General Electric (NYSE:GE) has relied heavily on the Power & Water ("P&W") and Aviation segments to provide strong revenue and earnings growth as it has sold numerous GE Capital assets. The reliance on the results from these two segments should continue for the foreseeable future due to the poor operating environment of the fourth largest industrial segment (Oil & Gas). The company made significant investments in the oil and gas industry before the downturn in commodity prices so GE has felt the pain (shown in the stock price) along with other companies in this industry.

In Q2 2015, the Oil & Gas segment accounted for 15% and 13% of the total industrial segment's revenues and profit, respectively. This is down from 18% and 16%, respectively, reported in the same period last year. The declining percentage is mainly a result of the segment struggling operationally, as the Oil & Gas segment's revenue has declined ~15% ($4.76 billion in Q2 2014 compared to $4.0 billion in Q2 2015).

On the other hand, the other industrial segments have been performing well over this period of time. In Q2 2015, the P&W and Aviation segments accounted for 49% and 57% of the total industrial segments revenues and profit, respectively. This shows how important these two segments are (and will be) to GE. Moreover, the P&W segment should provide the growth that will be necessary for the company to meet the previously provided guidance ($1.13-$1.20 in industrial operating earnings for 2015) while also continuing to invest for the future of the Oil & Gas segment.

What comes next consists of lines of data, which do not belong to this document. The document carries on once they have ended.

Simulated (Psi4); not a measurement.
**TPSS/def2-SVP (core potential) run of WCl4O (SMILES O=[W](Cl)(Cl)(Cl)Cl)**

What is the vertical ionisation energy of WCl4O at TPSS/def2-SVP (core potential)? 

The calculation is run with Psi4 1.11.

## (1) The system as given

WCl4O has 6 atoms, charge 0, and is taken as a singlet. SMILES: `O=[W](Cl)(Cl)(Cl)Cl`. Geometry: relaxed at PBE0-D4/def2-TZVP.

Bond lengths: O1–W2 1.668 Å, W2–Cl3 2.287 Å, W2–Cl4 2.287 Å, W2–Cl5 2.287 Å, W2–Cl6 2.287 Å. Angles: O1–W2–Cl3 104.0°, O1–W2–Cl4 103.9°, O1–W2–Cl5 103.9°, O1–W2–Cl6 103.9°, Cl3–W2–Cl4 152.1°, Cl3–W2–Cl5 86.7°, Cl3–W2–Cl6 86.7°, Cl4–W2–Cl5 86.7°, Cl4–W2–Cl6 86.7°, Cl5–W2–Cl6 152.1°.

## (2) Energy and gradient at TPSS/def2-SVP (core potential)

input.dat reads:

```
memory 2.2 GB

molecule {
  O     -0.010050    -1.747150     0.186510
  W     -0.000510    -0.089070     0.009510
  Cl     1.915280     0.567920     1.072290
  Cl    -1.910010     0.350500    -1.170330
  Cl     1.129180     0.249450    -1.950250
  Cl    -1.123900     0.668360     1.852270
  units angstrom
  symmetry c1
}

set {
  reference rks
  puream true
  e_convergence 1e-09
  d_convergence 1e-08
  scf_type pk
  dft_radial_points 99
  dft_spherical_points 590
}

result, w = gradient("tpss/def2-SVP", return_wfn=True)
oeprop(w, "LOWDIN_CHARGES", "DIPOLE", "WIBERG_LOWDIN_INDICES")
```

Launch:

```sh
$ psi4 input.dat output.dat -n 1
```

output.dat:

A Deeper Dive - The Power & Water Segment

In Q2 2015, the P&W segment had revenue of $6.8 billion (YoY increase of 8%) and profit of $1.2 billion (YoY increase of 8%). For the quarter, the P&W segment accounted for 25% and 28% of the total industrial segment's revenues and profit, respectively. The reported 18% operating profit was consistent with the prior period.

(click to enlarge)

(Q2 2015 Earnings Presentation)

In Q2 2015, the P&W segment's revenue was positively impacted by both volume growth ($0.8 billion) and price increases ($0.1 billion), and negatively impacted by Foreign Exchange ($0.4 billion) when compared to the prior period. The Foreign Exchange ("FX") impact is nothing new, as GE has been greatly impacted by it over the past few quarters. For example, FX negatively impacted the Q2 2015 Industrial segment revenues and profit to the tune of $1.3 billion and $0.215 billion.

(Q2 2015 10-Q)

For the six months ended June 30, 2015, the P&W segment's revenue was $12.5 billion (up from $11.8 billion at June 30, 2014) and the segment's profit was $2.1 billion (up from $2.0 billion at June 30, 2014). Again, the year-to-date increases in revenue (~6%) and profit (~4%) are important to the company as the Oil & Gas segment has been facing significant headwinds.

Revenue Breakdown & Order Information

For the quarter, Service revenues were up 6% and equipment revenues were up 10%. The equipment revenue growth was positively impacted by the 53% increase in renewables with one major factor being the 806 wind turbines shipments in Q2 2015 compared to 510 shipments in Q2 2014.

The segment had strong orders growth and increased its already large backlog. The P&W segment reported orders of $7.8 billion, which translated into growth of 22% (up 27% excluding FX). This contributed to the ~1% YoY increase in the backlog. More importantly, the high margin portion of the backlog (services) increased from $52.3 billion at Q2 2014 to $54.3 billion at Q2 2015 (increase of ~4%).

For unit orders, the YoY increase in gas turbine and wind turbine unit orders were 80% and 24%, respectively. This brings the year-to-date gas turbine orders slightly below the figure for the prior period and the wind turbine orders ~11% ahead of the prior period. In addition, during the conference call management highlighted the fact that they expected strong growth for gas and wind turbines going into the end of the fiscal year. This should bode well for the P&W segment's upcoming results.

The P&W segment has reported stellar revenue and earnings growth in the most recent quarter, and by all indications this should remain the case for the remainder of 2015.


I discussed the current GE valuation in "General Electric's Q2 '15 Earnings: Industrial Results and Current Valuation", and the analysis in that article is still on point. There are several long-term catalysts that are not yet baked into the current stock price, but at the same time there is a great deal of uncertainty related to the future of this company. Therefore, based on the analysis and these factors I believe that GE is fairly priced at $25 (~4% below today's price).

Management has already made great progress towards the goal of having 90% of earnings come from the industrial businesses by 2018, and as a result the P&W segment will play a vital role in the future of this company. The results for this segment have been impressive over the past few quarters, and the segment will likely continue to impress in the upcoming quarters. Accordingly, the P&W segment is powering GE towards management's long-term goal.

Full Disclosure: I plan to add to my long position if the stock price drops to the mid-$25 range.

Disclaimer: This article is not a recommendation to buy or sell any stock mentioned. These are only my personal opinions. Every investor must do his/her own due diligence before making any investment decision.